Linux Prepares For AMD Servers With Aldebaran GPU Nodes Sporting HBM2
These new heterogeneous AMD system details were revealed today as part of a set of patches prepping the AMD64 EDAC (Error Detection And Correction) kernel driver code for non-CPU nodes. The AMD64 EDAC driver is for traditionally dealing with and correcting system DRAM ECC errors while now being extended to GPU node memory accessible from the CPUs via the xGMI high-speed interconnect.
The public patches note that there will be systems with GPU nodes connected via xGMI links and the GPU dies have HBM2 memory. The patches go on to confirm those nodes as being Aldebaran, the codename for a next-gen AMD CDNA GPU/accelerator that saw initial kernel driver support in Linux 5.13 and continues seeing more open-source driver work around it. Aldebaran is the apparent successor to MI100 "Arcturus" and thus presumably will debut as something along the lines of the AMD Instinct MI200.
These patches published a short time ago note that Aldebaran has two dies (further confirming Aldebaran as an MCM design) with each having four unified memory controllers (UMCs). Each unified memory controller manages eight memory channels that each are connected to 2GB of HBM2 (or HBM2E) memory.

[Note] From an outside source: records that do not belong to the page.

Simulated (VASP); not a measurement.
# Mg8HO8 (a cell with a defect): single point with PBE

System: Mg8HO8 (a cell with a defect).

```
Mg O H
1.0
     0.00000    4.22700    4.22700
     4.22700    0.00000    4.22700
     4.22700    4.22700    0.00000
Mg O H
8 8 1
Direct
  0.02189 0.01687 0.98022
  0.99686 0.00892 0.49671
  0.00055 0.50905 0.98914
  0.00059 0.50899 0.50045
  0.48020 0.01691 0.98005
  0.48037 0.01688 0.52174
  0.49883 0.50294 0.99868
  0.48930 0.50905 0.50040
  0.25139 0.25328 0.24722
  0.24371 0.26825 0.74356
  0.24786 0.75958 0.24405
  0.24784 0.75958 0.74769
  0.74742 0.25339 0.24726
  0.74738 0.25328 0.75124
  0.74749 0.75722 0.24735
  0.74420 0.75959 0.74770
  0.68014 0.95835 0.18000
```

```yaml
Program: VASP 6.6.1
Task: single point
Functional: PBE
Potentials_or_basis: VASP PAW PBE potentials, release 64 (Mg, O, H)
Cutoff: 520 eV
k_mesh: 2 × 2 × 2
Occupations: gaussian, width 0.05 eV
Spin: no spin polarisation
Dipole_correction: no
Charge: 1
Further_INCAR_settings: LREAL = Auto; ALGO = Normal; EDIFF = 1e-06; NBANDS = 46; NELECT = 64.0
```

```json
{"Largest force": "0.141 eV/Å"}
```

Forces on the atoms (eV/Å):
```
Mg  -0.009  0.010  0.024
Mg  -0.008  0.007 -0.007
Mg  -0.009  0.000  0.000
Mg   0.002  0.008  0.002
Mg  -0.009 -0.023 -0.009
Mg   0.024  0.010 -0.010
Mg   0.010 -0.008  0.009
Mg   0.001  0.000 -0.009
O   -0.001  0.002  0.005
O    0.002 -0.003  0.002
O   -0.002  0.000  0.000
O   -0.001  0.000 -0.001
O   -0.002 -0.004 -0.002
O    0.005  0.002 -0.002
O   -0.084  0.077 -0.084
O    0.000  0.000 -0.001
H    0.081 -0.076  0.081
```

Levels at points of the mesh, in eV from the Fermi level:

The seven patches posted prepare the EDAC memory driver for the notion of connected non-CPU nodes, recognizing the HBM Gen2 memory type, address translation on Data Fabric version 3.5, and related plumbing. Getting this Linux support squared away timely is being driven by the dominance of Linux in the HPC space and especially with AMD's increasing supercomputer design wins. Most notably Aldebaran and in turn this Linux code is likely what we are to see within the upcoming Frontier exascale supercomputer where it has been mentioned already to have the coherent interconnect between the EPYC CPUs and Radeon Instinct GPUs.
Given the timing of these patches with the Linux 5.14 merge window already open, these amd64_edac additions will likely land for Linux 5.15 unless drawn out by an extended review process.